Posts Tagged ‘Family’

Kid’s room

Sunday, October 18th, 2009

Are children’s imaginations stifled when their rooms are decorated with marketed themes? Keep their gray matter growing by giving them space to focus on what juices their own creativity; When rooms are filled with raw material, kids have optimum opportunity to become their own heroes.
As a child, 1 played on my bed for hours, pretending it was a Conestoga wagon plodding West. No toys were needed apart from a knit shawl and a bonnet borrowed from my grandmother. A scene change called for dramatic capture by Indians, after which I went barefoot and wove my hair into braids. All the action was happening inside my head. One of my own little girls outdid me, though. One day, completing a writing assignment on deadline at the typewriter on the dining table, I had piled up toys and dolls for Leyah to play with, then dove into my work. Later I noticed the room had become totally silent. My four year-0ld was sitting stock-still in a little chair in the middle of the floor, staring into space.
I panicked thinking something was terribly wrong. “Leyah, are you all right? Why don’t you play?” I said. “Get your dolls and, please, play house or something!”

Other ingredients necessary in kids’ play?

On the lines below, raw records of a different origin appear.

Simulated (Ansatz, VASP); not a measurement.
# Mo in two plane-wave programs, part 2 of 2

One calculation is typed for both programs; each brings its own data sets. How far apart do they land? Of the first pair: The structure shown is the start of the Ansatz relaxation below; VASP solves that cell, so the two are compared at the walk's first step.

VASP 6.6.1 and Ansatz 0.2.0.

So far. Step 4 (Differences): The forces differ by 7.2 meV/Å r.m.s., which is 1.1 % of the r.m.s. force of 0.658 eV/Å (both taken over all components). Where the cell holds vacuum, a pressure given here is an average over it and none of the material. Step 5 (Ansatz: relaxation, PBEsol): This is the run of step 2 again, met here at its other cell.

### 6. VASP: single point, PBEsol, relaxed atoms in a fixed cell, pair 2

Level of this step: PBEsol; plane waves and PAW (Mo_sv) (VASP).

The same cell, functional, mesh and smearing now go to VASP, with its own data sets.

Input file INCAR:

Friday, September 18th, 2009

A parent who is part of the entertainment. A parent to wrestle with, to be tickled by, and to dress up in silly clothes or funny hairstyles! Haven’t you noticed that kids can almost smell the emotional presence of an adult? A kid’s room where parents dare to tread in their own messy glory is the place where lullabies linger on. This is the place to let down your hair and get goofy for a change. Build a blanket fort and serve crumpets with chilled orange tea. Crawl into the closet for a friendly ghost story. Do a spontaneous puppet show behind the chest of drawers. Inspiration is everywhere.
Kids’ rooms are not about external space but about a certain place inside a child who senses vividly who she is. A pilot? A gardener? A dancer? A cop? Isn’t there a kid inside you and me who understands what celebrating life is all about? The spirit of experimentation is how our gifts emerge and grow. Since when did the kid in us depend on corporate marketing of media heroes? When you and I were children, didn’t we create our own superhero themes?
A kid tinkers around with musical instruments, with Mom and Dad’s grown-up tools, and with whatever can be taken apart and put back together in alternative ways. A wooly sock becomes a puppet with button eyes. Big appliance boxes are a miner’s tunnel or a cowboy’s hideout. Swatches of fun fabric are cut, swathed, and tied into place on birthday dolls. Big fat catalogs are the perfect resource for making mosaic pictures out of tiny of pieces.